You're right in all counts, and I'm ashamed I forgot the correct version of the quote. Thanks for the correction.

Continuing this line, right now the casualties are so one sided because the public is understandably very reluctant to shoot the police, even when that results in their immediate death. If that changes....


I've found myself thinking a lot about this recently: the asymmetry of self-defense.

In a civilized society, we outsource our violence to police and other agencies, with mostly net-positive results. If the police are wrong, our self-defense moves instead into the realm of courts and law (setting aside the flaws with those systems).

However, extreme abuses of police power change the equation. While there are obviously reasonable circumstances for a cop to execute you without trial (when you are posing an immediate danger), there are effectively zero circumstances where you are allowed to physically defend yourself against the police.

I'm not necessarily advocating that there should be a circumstance when it's okay to shoot a cop; rather, that there are behavioral and social side effects from that intrinsic asymmetry, which affects the relationship between the necesseties of state violence, the legal system that supports them, and the civilians caught in the middle, innocent or otherwise.

I've also been thinking about it in the context of drones and anti-insurgent warfare. In conventional war, the enemy is dehumanized generally, but no one is demonized for shooting back: it's expected behavior. But in the context of quasi-occupation, civilians have neither legal nor physical recourses for defense. Picking up a weapon automatically marks you as the enemy; your only defense is to do nothing and hope that your drone pilot is accurate and merciful. The typical rhetoric is that terrorists are the worst of the worst because they are willing to kill civilians, which I would agree with; yet wielding a gun against a uniformed soldier or even a drone effectively marks you as a terrorist all the same.

I don't own guns, and never plan to; while I'm not a knee-jerk pacifist, it's very important to me never to take a life, a pledge I would only break in the most extreme of circumstances. But I certainly hold a great deal of empathy for those who feel the need to take personal defense into their own hands, and I believe there is a solid case for seeing self-defense as an inalienable human right.

(At this point, I wonder if the best self-defense at home or abroad might be to capture or stream video 24 hours a day...)


"In a civilized society, we outsource our violence to police and other agencies...."

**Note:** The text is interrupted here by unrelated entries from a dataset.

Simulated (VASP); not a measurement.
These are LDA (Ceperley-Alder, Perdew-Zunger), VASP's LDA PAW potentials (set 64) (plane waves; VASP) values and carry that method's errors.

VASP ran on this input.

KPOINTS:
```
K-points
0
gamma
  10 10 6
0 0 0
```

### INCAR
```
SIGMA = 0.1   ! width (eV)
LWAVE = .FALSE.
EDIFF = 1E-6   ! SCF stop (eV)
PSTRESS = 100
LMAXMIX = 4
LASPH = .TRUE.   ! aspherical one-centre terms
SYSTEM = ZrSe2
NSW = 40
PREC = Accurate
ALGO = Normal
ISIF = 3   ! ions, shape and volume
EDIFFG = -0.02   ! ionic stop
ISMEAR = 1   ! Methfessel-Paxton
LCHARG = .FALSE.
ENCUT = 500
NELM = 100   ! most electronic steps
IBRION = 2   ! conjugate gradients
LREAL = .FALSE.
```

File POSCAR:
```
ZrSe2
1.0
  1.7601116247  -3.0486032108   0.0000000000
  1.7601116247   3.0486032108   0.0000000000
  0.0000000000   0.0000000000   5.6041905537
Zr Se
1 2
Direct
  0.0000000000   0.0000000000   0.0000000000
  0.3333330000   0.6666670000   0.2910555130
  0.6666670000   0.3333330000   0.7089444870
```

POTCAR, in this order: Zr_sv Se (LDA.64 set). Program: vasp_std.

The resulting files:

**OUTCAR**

I suspect you'll not be surprised that I strongly disagree. Honest police (I gather most of them, in fact) know they can't be everywhere, e.g. "When seconds count, the police are minutes away." Worse, it's well established in the courts that police have absolutely no duty to protect anyone in particular; the most recent case is particularly stark, on a subway Joseph Lozito subdued a knife wielding assailant taking quite a few injuries while the NYPD officers there cowered and locked themselves away.

Hmmm, have you ever lived in an area where concealed carry is shall issue and self-defense was encouraged by the local authorities? In my home town, which I've retired to, they went so far as to say a woman had an "absolute right" to use lethal force against some home invaders, and the staff of the required concealed carry class I and my father took were all active duty police officers who were entirely supportive of citizen self-defense.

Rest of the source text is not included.